Super Typhoon Sanba heads toward Okinawa

The strongest cyclone of 2012 is making its way north, putting the Ryukyu Islands on alert.

Super Typhoon Sanba

undefined   As seen from space, Sanba with its well defined eye, moves north torwards Okinawa [Nasa]

Super Typhoon Sanba is the 17th tropical cyclone of the 2012 typhoon season, as well as the strongest storm worldwide this year.

Currently 810km east of the Philippines and 850km south-southeast of Okinawa, Sanba is packing winds of 280kph with gusts to 335kph. If in the Atlantic, this would be equivalent to a category five hurricane.

Sanba has been mostly a “fish” storm for the last five days, keeping to the open waters of the west Pacific and away from any land. That, though, is about to change as the super typhoon marks its path towards the southern Japanese island of Okinawa.
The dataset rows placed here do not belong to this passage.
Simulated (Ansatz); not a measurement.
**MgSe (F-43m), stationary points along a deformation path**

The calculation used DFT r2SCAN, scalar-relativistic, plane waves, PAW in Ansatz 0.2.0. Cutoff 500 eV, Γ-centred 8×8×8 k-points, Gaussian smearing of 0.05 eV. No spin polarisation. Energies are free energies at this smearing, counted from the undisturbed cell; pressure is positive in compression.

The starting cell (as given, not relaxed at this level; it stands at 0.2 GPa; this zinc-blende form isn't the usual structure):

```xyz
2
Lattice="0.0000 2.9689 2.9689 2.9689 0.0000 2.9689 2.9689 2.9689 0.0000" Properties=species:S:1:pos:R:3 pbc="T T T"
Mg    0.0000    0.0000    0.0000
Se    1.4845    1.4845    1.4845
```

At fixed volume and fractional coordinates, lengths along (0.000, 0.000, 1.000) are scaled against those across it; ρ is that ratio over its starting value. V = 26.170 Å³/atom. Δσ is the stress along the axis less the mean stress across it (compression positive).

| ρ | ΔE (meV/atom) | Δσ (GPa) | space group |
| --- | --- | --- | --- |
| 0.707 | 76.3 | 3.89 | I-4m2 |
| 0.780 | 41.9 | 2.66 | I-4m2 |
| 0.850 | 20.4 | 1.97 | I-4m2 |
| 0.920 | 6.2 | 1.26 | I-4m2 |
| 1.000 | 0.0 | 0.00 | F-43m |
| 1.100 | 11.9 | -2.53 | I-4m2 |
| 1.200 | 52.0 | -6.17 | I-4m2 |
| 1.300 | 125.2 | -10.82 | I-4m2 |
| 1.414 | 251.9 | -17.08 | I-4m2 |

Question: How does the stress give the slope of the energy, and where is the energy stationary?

As of now, the weather forecast models are in agreement that Sanba has probably reached its peak intensity. By Saturday evening, the Ryukyu Islands of Japan will be bracing for a weakened, but still very powerful typhoon.

It has only been a little less than three weeks since Typhoon Bolaven made a similar path over Okinawa. Bolaven was responsible for several deaths, thousands of evacuations and left approximately 60,000 people without power. It was considered the strongest typhoon to hit the southern Japanese islands since 1956. Now Sanba could break this short-lived record.

By the beginning of next week, it will next be South Korea who will be on alert. The current forecast track takes the storm north into the East China Sea and then is expected to make landfall into South Korea.

There is still time for the path of Sanba to change. Locations as far west as Shanghai and as far east as Kyoto are still in the potential “cone of uncertainty” and should be on high alert until the storm has passed.